Web Scraping with Python’s Beautiful Soup
This workshop will introduce attendees to techniques for scraping information from the web using Python’s Beautiful Soup (bs4) toolkit. We will begin with a basic overview of the “anatomy” or structure of a webpage. Students will then learn how to write a script for extracting textual data from websites like Reddit and organizing it into spreadsheets. The second half of the workshop will explore how to use Python’s Pandas library to clean and analyze your data. In addition to technical skills, students are encouraged to engage with critical questions like: What is web scraping for and what can we, as researchers, learn from publicly available data? What are the potential ethical and legal challenges of data harvesting, and how do we do it responsibly?
Workshop Preparation
A beginner knowledge of Python is necessary for this workshop.

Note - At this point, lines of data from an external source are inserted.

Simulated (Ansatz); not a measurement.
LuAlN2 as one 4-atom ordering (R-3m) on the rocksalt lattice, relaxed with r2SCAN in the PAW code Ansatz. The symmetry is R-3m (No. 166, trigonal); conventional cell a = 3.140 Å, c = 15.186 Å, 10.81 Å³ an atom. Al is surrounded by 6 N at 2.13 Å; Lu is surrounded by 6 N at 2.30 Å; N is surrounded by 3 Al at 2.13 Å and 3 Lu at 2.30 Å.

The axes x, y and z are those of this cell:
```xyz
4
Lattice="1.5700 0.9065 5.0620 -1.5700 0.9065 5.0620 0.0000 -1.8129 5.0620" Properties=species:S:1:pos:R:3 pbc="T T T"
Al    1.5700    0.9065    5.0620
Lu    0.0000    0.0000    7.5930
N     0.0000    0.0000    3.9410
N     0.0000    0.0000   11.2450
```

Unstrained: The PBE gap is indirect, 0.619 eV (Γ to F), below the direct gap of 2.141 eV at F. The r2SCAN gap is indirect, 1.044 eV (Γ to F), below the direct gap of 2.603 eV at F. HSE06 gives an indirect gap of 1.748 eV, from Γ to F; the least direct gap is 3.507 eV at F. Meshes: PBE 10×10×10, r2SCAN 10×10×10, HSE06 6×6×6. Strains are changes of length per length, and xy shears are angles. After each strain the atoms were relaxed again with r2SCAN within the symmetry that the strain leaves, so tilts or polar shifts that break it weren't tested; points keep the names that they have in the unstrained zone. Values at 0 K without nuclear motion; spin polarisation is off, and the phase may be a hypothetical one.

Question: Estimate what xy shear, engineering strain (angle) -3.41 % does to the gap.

- Check out the Sherman Centre’s introductory asynchronous learning module on Python if you’d like to learn about Python.
Facilitator Bio
Chelsea Miya is a Postdoctoral Fellow with the Sherman Centre for Digital Scholarship at McMaster University. Her research and teaching interests include critical code studies, nineteenth-century American literature, and the digital humanities. She has held research positions with the SpokenWeb Network, the Kule Research Institute (Kias), and the Canadian Writing Research Collaboratory (CWRC). She co-edited the anthology Right Research: Modelling Sustainable Research Practices in the Anthropocene (Open Book Publishers 2021), and her article “Student-Driven Digital Learning: A Call to Action” appears in People, Practice, Power: Digital Humanities outside the Center (MIT Press 2021).